The present pensions system is wrecked beyond repair, but that doesn't mean that it can't be replaced with a system that is fair, equitable and workable

Last week we were led to believe that 1 million ill-treated local authority workers went on strike over the loss of (just one of) their pension rights. The event was heavily trailed and stage managed as "the biggest demonstration of anger since the general strike of 1926".

The loss wasn't the closure of their organisations' defined benefit pension scheme and their transfer to money purchase or personal schemes, as happened to many of the 9.8 million employees with private sector pensions. Nor was it the collapse and liquidation of their company and pension schemes, which has left 85,000 private sector employees and pensioners in various states of destitution. Nor were they considering the plight of 11.4 million people who have no private or personal top up and have to rely on the basic state pension.

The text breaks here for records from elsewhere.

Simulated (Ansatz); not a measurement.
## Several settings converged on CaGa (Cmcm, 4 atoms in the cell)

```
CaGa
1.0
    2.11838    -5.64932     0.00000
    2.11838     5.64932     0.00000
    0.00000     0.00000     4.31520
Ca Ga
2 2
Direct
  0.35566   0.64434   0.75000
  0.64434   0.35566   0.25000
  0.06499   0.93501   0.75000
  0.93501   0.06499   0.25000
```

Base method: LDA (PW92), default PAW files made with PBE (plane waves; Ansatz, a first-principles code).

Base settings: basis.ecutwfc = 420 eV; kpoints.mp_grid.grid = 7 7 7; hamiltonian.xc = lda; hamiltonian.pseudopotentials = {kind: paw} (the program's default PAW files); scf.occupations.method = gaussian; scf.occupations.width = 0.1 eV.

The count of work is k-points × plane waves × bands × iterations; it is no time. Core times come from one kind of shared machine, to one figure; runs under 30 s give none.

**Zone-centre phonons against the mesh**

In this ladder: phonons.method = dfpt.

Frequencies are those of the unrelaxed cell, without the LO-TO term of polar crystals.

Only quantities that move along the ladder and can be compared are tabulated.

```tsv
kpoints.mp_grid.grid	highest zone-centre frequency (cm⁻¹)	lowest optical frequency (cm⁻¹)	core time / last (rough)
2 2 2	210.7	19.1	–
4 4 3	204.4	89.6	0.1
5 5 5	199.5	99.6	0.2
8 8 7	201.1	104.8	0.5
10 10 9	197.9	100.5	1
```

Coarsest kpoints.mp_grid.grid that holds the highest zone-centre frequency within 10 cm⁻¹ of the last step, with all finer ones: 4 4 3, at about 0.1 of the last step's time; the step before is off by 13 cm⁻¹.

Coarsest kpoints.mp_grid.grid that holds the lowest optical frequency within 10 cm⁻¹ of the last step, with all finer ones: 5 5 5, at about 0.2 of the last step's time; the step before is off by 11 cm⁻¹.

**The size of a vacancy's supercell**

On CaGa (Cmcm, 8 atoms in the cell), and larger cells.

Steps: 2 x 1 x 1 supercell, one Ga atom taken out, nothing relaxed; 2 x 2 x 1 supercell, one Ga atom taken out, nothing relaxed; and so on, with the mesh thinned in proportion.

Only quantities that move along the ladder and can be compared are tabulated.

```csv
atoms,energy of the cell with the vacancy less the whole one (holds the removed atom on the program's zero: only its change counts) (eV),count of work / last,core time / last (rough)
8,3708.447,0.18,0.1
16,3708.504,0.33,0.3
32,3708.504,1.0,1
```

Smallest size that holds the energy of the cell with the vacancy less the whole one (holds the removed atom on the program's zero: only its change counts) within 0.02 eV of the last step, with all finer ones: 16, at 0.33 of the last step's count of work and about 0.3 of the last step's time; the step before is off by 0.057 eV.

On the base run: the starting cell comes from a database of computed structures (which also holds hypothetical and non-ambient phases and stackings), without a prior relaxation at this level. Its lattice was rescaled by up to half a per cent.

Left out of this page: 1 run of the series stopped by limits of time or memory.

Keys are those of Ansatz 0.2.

The scandalous "loss" that justified the closure of thousands of schools, libraries and day centres was that if council workers retired before the age of 65, their pension would be slightly reduced actuarially, in accordance with normal practice. The real scandal is that the workers and their unions arrogantly expect private taxpayers who are struggling with their own shrinking or non-existent pensions to subsidise the public sector's pension extravagance.

Retirement saving isn't all bad news, however. Revenue & Customs' simplification rules, effective from yesterday, mean that you can save securely in schemes such as SIPPS, which are under your own control and so buy investments that will give you a much better return than the old insurance-based schemes. The Turner Reports suggestion of "new" National Savings-type schemes are another independent way forward, as are the similar employer-free, easy-to-buy-and-understand schemes coming from the financial services industry. They will be government approved, but the provider will be directly responsible to the savers (as with ISAs).

But how do we transfer the principles of more attractive, better value-for-money schemes to most retirement savers, and share the state subsidy of pensions more equitably across all sectors? By drawing a line under the old, discredited defined benefit schemes and starting again from scratch.

The role of the pension protection fund must be changed to one of actively managing closed defined benefit funds on a continuing, draw-down basis, until they are all paid out in 50-60 years' time. Then transfer all public and private sector defined benefit schemes into the fund, closing them all at the same time and prohibiting the formation of new ones. All the schemes that failed before the PPF deadline would be included to pick up most of the 85,000 disenfranchised failed schemes' members.

Solvent employers (including the government) would continue to make up their deficits annually into the fund and the PPF would pay full pension entitlements to everyone (not 80%, as at present).

The real scandal is that taxpayers are expected to subsidise the public sector’s pension extravagance

Any other topping up would come from the taxpayer.

Transition arrangements would be necessary to protect those within 10 years of retirement age.

Employers would continue to contribute to their employees' new-style private retirement savings schemes, either individually or as a group. The financial services industry would then be charged with developing much-improved schemes that provide proper value for money.

Such radical changes can only be achieved if we take retirement savings and pensions entirely out of the political arena. We must create an independent Pensions Board along the lines of the Bank of England's Monetary Policy Committee, thereby taking responsibility for pension-related matters from the Treasury and Revenue & Customs. The Pensions Regulator and PPF would be responsible to this board. As with the MPC, this will require cross-party consensus.

The responsibility for the rapid decline of our pensions system must be shared between the pensions industry, employers, but mainly the government, whose inept, sledgehammer regulation destroyed the previously successful voluntary system. Employees and tax payers are not entirely blameless. We have to take more interest in our own retirement saving, and we can start by pressing our constituency MPs to win cross-party support for political change.